That last Mother's Day in the nursing home, my sister was barely speaking to me. I was used to her anger; so I missed her rising desperation as she helped our frail dad get through that terrible last year of my mother's life. I wish now, that instead of just feeling guilty, I 'd used this day in an unorthodox way -- to thank the sibling who was helping care for my mother. I missed that chance, but you don't have to.
Currently, 43 million people are caring for an aging parent or relative. Ninety-one percent of them say this responsibility is not shared equally, and 51 percent say they do it alone. Demographics tell us that 85 percent have siblings. Yet every day professionals who work with aging families hear the poignant cries of caregivers who feel abandoned by their siblings, desperately in need of a little understanding of what they're going through, and some plain old appreciation. Yet many of their siblings are blind to what seems to others blindingly obvious.
Why? For one thing, the need for long-term family caregiving is new and we have no model for how to do it--or how to understand it as a famly passage. Because of the unprecedented longevity of our parents, we siblings are engaging in the longest family reunion in history. Just as in those annual "home for the holidays" movies, old family roles kick in automatically, and every one becomes who they were when they were ten. But this is no weekend reunion, and it's no comedy either. Those roles that worked when we we kids -- maybe Dad as decision-maker, older sister as responsible one, etc -- don't work amymore, especially when we're in crisis. Some people are missing, and everyone is changed. Yet adaptation comes hard, and many siblings are stumbling and uncertain.
Here's the most common family scenario when a parent, typically a widowed mother, requires help, a little or a lot. One sibling takes on the major role, which expands over time, often becoming overwhelming. In far too many families, sisters and brothers remain not only uninvolved but unsupportive.
This newness of this family passage is further compounded by the unique dynamics of each family, with many common patterns. On the caregivers' side, these include difficulty saying what they need and resentment that pushes their siblings away. On the siblings' side, they include: a genuine lack of understanding of what their sister or brother is going through, and guilt that makes them withdraw, attack, or minimize the caregiver's experience. Old rivalries can also play in big-time on both sides.

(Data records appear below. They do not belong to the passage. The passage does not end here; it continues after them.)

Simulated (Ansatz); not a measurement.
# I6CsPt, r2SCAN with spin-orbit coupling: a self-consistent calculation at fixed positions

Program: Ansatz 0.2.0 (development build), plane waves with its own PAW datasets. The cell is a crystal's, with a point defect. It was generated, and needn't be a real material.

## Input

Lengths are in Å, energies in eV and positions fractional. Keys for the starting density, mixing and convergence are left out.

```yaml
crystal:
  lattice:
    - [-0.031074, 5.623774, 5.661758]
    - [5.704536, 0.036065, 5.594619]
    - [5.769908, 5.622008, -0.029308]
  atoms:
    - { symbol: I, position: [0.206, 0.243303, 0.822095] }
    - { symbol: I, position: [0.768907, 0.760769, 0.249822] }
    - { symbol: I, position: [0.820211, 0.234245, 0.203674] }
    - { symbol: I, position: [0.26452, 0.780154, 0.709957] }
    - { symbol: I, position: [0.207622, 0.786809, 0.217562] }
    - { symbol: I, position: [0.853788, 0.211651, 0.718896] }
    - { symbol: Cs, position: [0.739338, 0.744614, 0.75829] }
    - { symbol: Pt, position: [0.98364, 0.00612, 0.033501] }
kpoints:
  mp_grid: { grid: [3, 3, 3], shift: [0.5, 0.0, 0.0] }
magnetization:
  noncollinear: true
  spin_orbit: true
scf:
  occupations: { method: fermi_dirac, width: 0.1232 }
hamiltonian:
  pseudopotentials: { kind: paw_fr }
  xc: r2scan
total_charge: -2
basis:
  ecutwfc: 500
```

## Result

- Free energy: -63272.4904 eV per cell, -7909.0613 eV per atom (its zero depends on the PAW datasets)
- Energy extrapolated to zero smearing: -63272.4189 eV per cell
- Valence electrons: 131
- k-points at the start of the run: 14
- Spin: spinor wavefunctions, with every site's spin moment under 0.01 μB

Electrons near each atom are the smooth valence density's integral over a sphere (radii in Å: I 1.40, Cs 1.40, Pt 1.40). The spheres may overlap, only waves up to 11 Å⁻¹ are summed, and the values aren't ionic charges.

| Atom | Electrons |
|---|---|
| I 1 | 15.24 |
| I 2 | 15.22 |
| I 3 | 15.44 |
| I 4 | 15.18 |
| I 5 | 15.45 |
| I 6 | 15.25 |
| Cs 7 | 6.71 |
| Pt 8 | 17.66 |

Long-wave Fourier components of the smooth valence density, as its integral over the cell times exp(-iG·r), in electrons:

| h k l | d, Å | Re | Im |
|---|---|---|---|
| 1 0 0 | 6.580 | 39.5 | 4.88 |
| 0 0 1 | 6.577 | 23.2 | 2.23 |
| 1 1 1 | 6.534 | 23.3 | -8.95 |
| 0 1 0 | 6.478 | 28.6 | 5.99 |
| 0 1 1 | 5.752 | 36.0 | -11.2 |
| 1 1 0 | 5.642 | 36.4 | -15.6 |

Nobody knows better than I that in deeply-conflicted families, a simple thank-you, even when possible, just won't do it. But this is what I've witnessed in many families. The proverbial light goes on in people when they hear that they can really contribute by calling and saying: How are you doing?, Is there anything I can do?' and 'Thank you!" I have also heard a note of joy accompany this epiphany as their guilt lifts -- or, at least, diminishes.